Sometimes, in your darkest fantasies, when you’re struggling to process the latest outrage from this trumped-up president — you might just entertain visions of the regicides that feature in two Valley productions. One of them is about presidential assassins, the other is a Greek tragedy brought here via Africa.

Before Hamilton burst on the scene, Stephen Sondheim’s Assassins was the top contender for Unlikeliest Premise for a Musical. In it, nine angry footnotes to history make their case that shooting the President of the United States will fix everything and, not incidentally, make them immortal, or at least famous.

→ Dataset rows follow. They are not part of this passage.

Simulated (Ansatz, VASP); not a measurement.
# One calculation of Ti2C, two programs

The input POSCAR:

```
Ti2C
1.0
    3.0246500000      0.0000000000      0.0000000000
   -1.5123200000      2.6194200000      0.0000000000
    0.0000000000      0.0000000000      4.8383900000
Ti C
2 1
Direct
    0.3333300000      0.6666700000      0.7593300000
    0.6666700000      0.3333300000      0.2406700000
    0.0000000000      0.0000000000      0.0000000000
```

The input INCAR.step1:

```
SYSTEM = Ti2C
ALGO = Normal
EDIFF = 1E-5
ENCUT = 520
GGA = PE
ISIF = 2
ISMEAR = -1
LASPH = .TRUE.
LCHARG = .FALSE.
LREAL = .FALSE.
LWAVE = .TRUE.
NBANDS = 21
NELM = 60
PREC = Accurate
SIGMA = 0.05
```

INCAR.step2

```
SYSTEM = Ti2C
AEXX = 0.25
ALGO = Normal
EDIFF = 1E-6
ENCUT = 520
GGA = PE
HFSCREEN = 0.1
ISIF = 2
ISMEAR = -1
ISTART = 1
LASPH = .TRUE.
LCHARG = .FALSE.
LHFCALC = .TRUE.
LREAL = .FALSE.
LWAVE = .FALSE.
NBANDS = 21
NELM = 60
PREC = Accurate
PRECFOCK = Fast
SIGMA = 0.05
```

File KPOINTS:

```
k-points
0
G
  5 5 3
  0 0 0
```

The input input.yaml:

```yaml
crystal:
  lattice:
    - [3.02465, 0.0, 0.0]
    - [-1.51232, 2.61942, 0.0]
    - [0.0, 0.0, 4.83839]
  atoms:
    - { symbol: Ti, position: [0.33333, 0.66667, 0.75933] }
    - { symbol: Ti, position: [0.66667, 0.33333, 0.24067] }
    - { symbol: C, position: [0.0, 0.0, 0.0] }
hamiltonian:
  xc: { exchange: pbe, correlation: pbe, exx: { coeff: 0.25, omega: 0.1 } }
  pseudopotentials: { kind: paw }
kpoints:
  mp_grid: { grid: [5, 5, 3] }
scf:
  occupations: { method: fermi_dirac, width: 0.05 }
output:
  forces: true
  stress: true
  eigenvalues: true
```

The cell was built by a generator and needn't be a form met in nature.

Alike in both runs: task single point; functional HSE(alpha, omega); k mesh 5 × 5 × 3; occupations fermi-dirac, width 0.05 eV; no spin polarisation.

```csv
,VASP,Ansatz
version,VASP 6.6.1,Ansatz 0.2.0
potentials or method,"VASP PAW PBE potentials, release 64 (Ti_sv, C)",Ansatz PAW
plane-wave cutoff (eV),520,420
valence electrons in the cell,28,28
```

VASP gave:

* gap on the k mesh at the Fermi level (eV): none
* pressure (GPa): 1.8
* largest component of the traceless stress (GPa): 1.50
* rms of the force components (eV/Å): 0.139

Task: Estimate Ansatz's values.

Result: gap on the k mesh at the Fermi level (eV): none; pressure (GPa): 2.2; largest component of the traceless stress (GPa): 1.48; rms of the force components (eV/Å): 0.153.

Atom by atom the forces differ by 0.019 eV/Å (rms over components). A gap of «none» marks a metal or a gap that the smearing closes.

From John Wilkes Booth, who killed Lincoln partly out of Confederate fervor and partly because his acting career was on the rocks, to John Hinckley, who shot Ronald Reagan to get Jody Foster’s attention, these gun-toting underdogs see themselves as men — and in two cases women — with a mission. In their crazed fantasies, they aim to avenge social wrongs and/or personal affronts. They are people for whom the American Dream has turned out to be a dud, and who think a magic bullet will finally make it come true.

For some of the would-be assassins, squeezing the trigger is a political act. When Leon Czolgosz takes aim at William McKinley, he’s acting for all the oppressed slaves of capitalist industry. For some, it’s mainly personal. Giuseppe Zangara’s poverty and despair, enflamed by the pain from his ulcer, drive him to fire at FDR’s motorcade.

In 1975, Charles Manson’s sometime girlfriend, Lynette “Squeaky” Fromme, and Sara Jane Moore, a bored neurotic housewife, both tried, separately, to kill Gerald Ford (of all people). Here, the librettist, John Weidman, brings them together in a mutual plot that is planned and enacted in a series of Chaplinesque misadventures.

Assassins isn’t a standard theater piece, more a musical revue, its songs recalling the music of the various historical periods in a 90-minute saunter through a rogue’s gallery of losers and lunatics with one common purpose. The show was a bit of a flop when it debuted in 1990, but its reputation has grown with the years and several successful revivals. This weekend it plays in Northampton, staged by the adventurous K&E Productions, which debuted last year with another macabre Sondheim, Sweeney Todd.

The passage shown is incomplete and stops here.